I have been reading all this Abbasid poetry lately. Woweewoo, did those 10th century Arabs know how to party! Here's an example: Attending a dinner party, Hassan was asked what he liked most about being alive. I couldn't agree more with the list the rattled off.
The Pleasures of Hassan, a 10th century fool, as reported by wandering historian 'Ali ibn Muhammad Abu Hayyan al-Tawhidi
-feeling smooth, shiny and round forms
-scratching myself when I itch
-eating pomegranates in summer
-sleeping with wild women and beardless boys
-walking without trousers among people who have no shame
-seeking a quarrel with sullen people
-finding no resistance on the part of those I love
-associating with idiots
-frequenting faithful fellows like brothers and not seeking the company of vile souls
[This is quoted directly and in its entirety from Robert Irwin’s Night and Horses and the Desert (p173), which cites Abdelwahab Boudiba's Sexuality in Islam (London, 1985; translated from French by Alan Sheridan), p 128 as the source of this quote. This isn't twitter. Here is a context that allows any reader to further their interest in this topic.]

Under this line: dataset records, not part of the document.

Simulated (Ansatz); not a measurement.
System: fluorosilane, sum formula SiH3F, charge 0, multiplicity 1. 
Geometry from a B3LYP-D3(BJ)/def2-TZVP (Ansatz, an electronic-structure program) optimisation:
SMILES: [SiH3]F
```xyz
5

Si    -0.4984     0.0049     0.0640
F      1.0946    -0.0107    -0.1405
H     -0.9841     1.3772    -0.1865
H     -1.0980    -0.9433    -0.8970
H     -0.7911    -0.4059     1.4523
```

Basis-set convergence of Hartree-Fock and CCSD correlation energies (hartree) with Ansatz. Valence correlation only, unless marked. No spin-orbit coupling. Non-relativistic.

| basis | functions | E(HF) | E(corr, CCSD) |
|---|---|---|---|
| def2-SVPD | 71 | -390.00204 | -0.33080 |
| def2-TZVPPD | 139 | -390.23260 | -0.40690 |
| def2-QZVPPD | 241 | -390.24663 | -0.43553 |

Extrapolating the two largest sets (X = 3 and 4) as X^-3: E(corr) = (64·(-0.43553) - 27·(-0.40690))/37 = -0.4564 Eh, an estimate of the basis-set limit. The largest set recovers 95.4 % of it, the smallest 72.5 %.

The list moves from general conditions to simple bodily pleasures to a sense of the relational and intimate. Maybe it is an unfounded sense of importance or self-centeredness about the present that makes me marvel at how 1000 years hasn't changed a thing. Pomegranate drips from a chin in sunshine, pestering the pouty and somber to get a rise, a palmed pebble are all as satisfying to me as they were to Hassan. I'm not trying to say there is some human condition that links us. (GAG) Rather, I am just impressed with Hassan's excellent selection of ideas. The variety of pleasures and the perfect icons that represent them are what makes this recipe for happiness so great. It's like he reached out from his tent near Baghdad to give a shaka.